Where do Small Businesses get it wrong
Kenny Salas
By: kennysalas
Read in 4 minutes

Where Do Small Businesses Get It Wrong? (Series 1 of 2)

I have worked through hundreds of client engagements at Camino Financial. Along this process, I have found common challenges small business owners face. Inspired to provide solutions to these challenges, I began these series of articles.
In the “Where do Small Businesses Get It Wrong?” series, I plan to shed light on ways entrepreneurs can avoid these common mistakes. Make sure you read the next one in the series, Where Do Small Businesses Get it Wrong?: No Business Plan

Complacency with Small Size

Solution: Think BIGGER

Many small business owners operate a “lifestyle business.” They perceive their business almost as a paid job. They see the business as a way to pay the bills and cover discretionary spending. Also, the owner is reluctant to re-invest their earnings into the business in any form. For example, marketing, reporting systems or employees.

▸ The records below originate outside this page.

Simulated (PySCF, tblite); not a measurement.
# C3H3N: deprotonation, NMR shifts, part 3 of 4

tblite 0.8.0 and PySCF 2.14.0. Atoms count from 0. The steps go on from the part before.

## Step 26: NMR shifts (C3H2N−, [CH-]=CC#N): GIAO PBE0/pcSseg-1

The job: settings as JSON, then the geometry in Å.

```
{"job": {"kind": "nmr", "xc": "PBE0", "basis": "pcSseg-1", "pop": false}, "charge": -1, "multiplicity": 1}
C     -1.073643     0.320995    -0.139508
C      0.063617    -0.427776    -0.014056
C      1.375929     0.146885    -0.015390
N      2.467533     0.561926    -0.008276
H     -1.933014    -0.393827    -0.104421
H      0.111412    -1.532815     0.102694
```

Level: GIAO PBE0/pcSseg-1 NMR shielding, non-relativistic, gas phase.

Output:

Every business has to start somewhere. Out of the 28.7 million small businesses in the United States, half of them are home-based. Around 23 million are sole proprietorships (State of Small Business, Mills & McCarthy, 2014). In fact, our business, Camino Financial, started in a graduate school dorm. We encourage small businesses to think BIGGER. Especially when the competition is larger and growing.

So what’s wrong with being small?

Limited Resources to Compete Against Larger Players

The smaller the business, the more limited their resources. It is also harder for them to access debt or other forms of capital. Large companies find it easier to grow as they invest in resources. Such resources could be employees, technology, and marketing. This helps them out-compete smaller players.


If the business is small, chances are the business is not diverse. We are thinking about geographic reach, customer base, and/or product portfolio. Being less diverse makes a business susceptible to binary risk. This means that the business can disappear with one unforeseen change in operations. What happens if there is a fire at a business’s single store location? What happens if the largest customer leaves? What happens if a core product gets undercut by a competitor?

Limited Benefits From Scale

The more a business grows, the stronger the purchase-power it has with its suppliers. Besides, a larger business can leverage its fixed costs and assets. This will help them generate incremental sales that flow to the bottom-line.


Small businesses tend to be under-capitalized in the form of technology, equipment, retail space, and other assets. Without reinvestment, a business runs a higher risk of losing its competitive edge and customers.
The solution is simple, think BIGGER. There are countless of resources available to small business owners like you to help them think BIGGER. We encourage you to go to your local small business development center or Chamber of Commerce. Or, visit a larger competitor and see how a business can do things better.